As many as 100 armed militia members seized control of a Fish and Wildlife Services building in a remote part of eastern Oregon on Saturday and threatened to shoot law enforcement officers who attempt to kick them out.
Led by Ammon Bundy, the son of the Nevada rancher whose standoff with the Bureau of Land Management over cattle grazing fees made national headlines in 2015, the group took over the headquarters of Malheur National Wildlife Refugee shortly after a peaceful march in the nearby town of Burns. The militia’s latest cause celebre is that of Dwight and Stephen Hammond, father-son ranchers who face prison time under an anti-terrorism statute for setting fires on federal lands. Both Hammonds already served short sentences for the crime, but after they got out, they were re-sentenced to the mandatory minumum of five years.
In addition to freedom for the Hammonds, the Bundy group is demanding that the federal government give up control of nearby Malheur National Forest.

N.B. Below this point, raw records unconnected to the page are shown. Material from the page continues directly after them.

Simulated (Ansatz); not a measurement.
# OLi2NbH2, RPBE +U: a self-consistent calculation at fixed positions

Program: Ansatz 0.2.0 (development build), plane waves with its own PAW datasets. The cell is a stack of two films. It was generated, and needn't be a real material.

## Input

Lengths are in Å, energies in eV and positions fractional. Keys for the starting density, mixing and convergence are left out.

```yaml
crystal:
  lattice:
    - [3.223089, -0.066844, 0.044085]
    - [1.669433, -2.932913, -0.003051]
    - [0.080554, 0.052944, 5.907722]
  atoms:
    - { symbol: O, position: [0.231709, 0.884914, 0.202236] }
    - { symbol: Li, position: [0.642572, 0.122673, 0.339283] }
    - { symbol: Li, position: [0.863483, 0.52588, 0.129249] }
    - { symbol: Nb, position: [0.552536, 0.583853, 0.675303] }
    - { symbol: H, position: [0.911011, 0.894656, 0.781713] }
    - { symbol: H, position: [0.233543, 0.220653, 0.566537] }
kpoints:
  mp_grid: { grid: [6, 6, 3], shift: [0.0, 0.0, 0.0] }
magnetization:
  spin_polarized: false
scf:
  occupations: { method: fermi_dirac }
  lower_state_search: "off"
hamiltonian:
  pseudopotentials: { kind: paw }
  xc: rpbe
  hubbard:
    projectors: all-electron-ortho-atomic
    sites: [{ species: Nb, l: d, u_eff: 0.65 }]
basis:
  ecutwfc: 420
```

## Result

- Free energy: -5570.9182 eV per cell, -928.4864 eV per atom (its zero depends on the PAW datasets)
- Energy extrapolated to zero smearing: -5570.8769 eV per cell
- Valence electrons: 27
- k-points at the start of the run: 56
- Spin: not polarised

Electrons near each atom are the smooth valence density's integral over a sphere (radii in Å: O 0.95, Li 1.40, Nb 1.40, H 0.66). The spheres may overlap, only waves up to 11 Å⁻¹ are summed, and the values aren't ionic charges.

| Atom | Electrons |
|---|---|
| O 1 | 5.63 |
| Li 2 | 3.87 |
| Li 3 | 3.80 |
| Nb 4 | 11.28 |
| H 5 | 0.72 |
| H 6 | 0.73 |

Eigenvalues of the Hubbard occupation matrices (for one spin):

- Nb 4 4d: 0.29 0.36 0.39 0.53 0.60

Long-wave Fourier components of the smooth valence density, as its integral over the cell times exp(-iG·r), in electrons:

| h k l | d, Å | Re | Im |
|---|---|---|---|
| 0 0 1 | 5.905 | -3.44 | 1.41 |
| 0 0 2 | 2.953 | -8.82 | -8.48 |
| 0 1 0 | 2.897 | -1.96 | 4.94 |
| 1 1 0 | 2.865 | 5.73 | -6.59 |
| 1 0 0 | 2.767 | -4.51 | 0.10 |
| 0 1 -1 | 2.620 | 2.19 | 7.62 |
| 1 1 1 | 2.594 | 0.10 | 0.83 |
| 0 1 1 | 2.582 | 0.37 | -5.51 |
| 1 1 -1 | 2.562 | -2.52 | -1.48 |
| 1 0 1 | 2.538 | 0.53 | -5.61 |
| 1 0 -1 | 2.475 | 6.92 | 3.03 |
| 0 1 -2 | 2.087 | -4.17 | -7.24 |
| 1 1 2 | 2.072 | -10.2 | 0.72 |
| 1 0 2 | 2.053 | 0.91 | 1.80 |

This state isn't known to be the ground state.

The Malheur occupation is only the latest in a long line of armed confrontations between conservative land rights activists and the federal government on public lands. But the clearest historical precedent for Saturday’s takeover came in 1966, when Alianza Federal de Mercedes, a group founded by Chicano land rights activist Reies Lopes Tijerina, occupied a part of Carson National Forest north of Santa Fe and declared it New Pueblo Republic of San Joaquin del Rio de Chama. They even arrested two Forest Rangers who come to confront them, and charged them with trespassing. Tijerina’s occupation lasted all of one day. Ammon Bundy told the Oregonian on Saturday that his group might hold their position for years.